The proxy and instrumental data correlate at 0.80 over 1860–2006. Correlation coefficients remain approximately constant after 20-year high- and low-pass filtering, which is suggestive of near equal fidelity among inter-annual to multi-decadal variability. Nevertheless, a detailed examination of the proxy/target relationship over different frequency domains indicates some decadal-scale disagreements during the early and late 20th century (Figure 2D–E), as well as some discrepancy in the timing of positive extremes. The 20-year low-pass filtered timeseries exhibit slightly higher reconstructed values, relative to measured temperatures, from ∼1915–1945 and slightly lower temperatures from ∼1985–2006. The level, direction and timing of disagreement between the proxy and target records, however, do not indicate any systematic ‘Divergence’ during the 20th century (e.g. [18]).

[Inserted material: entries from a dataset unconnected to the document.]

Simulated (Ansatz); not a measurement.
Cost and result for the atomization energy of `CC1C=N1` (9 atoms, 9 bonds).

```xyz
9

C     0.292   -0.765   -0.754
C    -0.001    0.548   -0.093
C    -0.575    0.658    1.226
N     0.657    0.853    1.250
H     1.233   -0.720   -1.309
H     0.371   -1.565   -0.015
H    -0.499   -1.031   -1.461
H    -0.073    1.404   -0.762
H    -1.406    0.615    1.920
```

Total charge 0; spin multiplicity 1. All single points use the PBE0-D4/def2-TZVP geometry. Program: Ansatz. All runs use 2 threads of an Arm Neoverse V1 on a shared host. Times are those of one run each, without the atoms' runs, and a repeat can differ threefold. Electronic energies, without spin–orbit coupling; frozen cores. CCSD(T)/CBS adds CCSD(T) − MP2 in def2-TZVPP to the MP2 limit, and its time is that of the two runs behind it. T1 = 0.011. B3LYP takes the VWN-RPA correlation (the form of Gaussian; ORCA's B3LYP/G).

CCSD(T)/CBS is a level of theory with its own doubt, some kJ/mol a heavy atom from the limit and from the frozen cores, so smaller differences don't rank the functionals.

The proxy reconstruction is found to be less sensitive to warm than to cold extremes (Table S2), a trait shared with other MXD-based temperature reconstructions, which typically better capture cold temperature events (e.g. [3], [19]–[21]). Five of the ten coldest reconstructed and observed summers are common to both records, whereas only two out of the ten warmest years are indicated by both the instrumental and tree-ring data (Table S2). However, it should be noted that both the warmest (1937) and coldest (1902) instrumentally recorded summers are robustly retained by the MXD data.

The new summer temperature reconstruction spans the period 1483–2006 and reveals inter-annual to multi-decadal fluctuations without clear indication for cooler LIA and warmer recent conditions (Figure 4A), which contrasts evidence from other regions (e.g. [19], [22]) and larger scales (e.g. [1], [23]). Warming is most pronounced around 1500, 1660, 1780, and 1930. Cooling is most distinct during the first half of the 17th century. The ten warmest summers occur sporadically throughout the reconstruction (Table S2). The warmest reconstructed JJA temperature occurred in 1937 (3.11°C), while the coldest reconstructed summer occurred in 1633 (−4.19°C).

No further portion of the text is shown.